Director: Ilya Naishuller
Starring: Sharlto Copley, Tim Roth, Haley Bennett
A man named Henry finds himself on a plane with people trying to save him and some other people trying to kill him. With no memory, and no speech, he must navigate a series of terrains and come out on top. Oh, and he also has a couple of robotic limbs. Also, he runs on some sort of battery that he can charge through a port on his chest. So what were the events that led up to this? Who cares! It’s a half man half machine ripping apart everyone in his path!
Hardcore Henry borrows heavily from Crank but also tries to set itself apart. It is the lovechild of an orgy between GTA, Hitman, Crank, RoboCop, and a bunch of other things as well. It does not concern itself with minor details such as dialog and back stories and plunges headlong into an abyss of violence.
The best parts of the movie are the ones with no dialog. There is also a pale blonde Russian villain, who plans of creating an army of human robots. The villain, who seems to have learned his Russian from watching other villains with Russian accents, is over the top and unintentionally comical. He also knows telekinesis by the way. How, you ask? Doesn’t really matter. Also present here is Tim Roth who makes an appearance in a ‘don’t blink and you’ll still miss it’ role.

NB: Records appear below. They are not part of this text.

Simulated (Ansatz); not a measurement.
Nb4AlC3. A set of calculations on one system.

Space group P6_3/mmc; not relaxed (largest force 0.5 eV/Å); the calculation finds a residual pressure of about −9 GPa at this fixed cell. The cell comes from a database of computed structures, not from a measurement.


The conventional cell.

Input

The film is basically a live action video game with rehashed concepts but unique execution. The novelty wears off quick. The quality of the action here is top notch; even if it is unnecessary at times. It is said as many as 10 different men essayed the stunts of Henry. The stunt team deserves the credit for carrying a very one-dimensional plot and still almost making it work. Watching the movie is a lot like playing a video game with a selfish friend who doesn’t want to share the joystick. As a result, you’re stuck watching him play for hours.
50 minutes into the film, we still know nothing about Henry. The intrigue created around him is stretched out and is reflective of lazy writing. Also, the fact that he has no voice and we don’t see his face creates a distance and leaves the viewer uninvested. He could be any lead video game character ever. A mere first person action based bullet and gore fest is not enough to make a 1 and half hour long movie stick together.
But thanks to Hardcore Henry, we now we know that the action movie may not be the same again. This might be remembered as one of the first few action films to take the path less taken, that of the first person shooter. Sadly, it squanders what was a golden opportunity.
Gopro cameras are used liberally here and the results are interesting, despite being disorienting after a while. The parkour based foot chases are one of the very few high points in the movie.
The first half aimlessly tries to establish the locale and the major dramatic question. The second half catches your attention as it picks up momentum.
With an absent protagonist, a lot of the movie relies on reactions to Henry. Starring in the role of Henry is a pair of hands. This gives people such as myself hope that I may also be a lead in a movie someday.
Set to pulsating music, the chase sequences are the main draw here and oddly immersive despite the lack of a coherent narrative to tie them together. The film is less of a movie and more of an exhibition of the prowess of the action directors and stunt coordinators, and a lot of freestyle running.
It’s almost like someone saw a video game and thought of doing the exact same thing, but with real people and even lesser emotions. There are customary sidekicks , missions signified on maps and a lot of slow walking as well.
We recommend waiting for someone to upload a montage of all the best sequences of the movie on YouTube and just watching that. But if you do go, you’ll be witness to possibly the foundation of a whole new kind of action movie.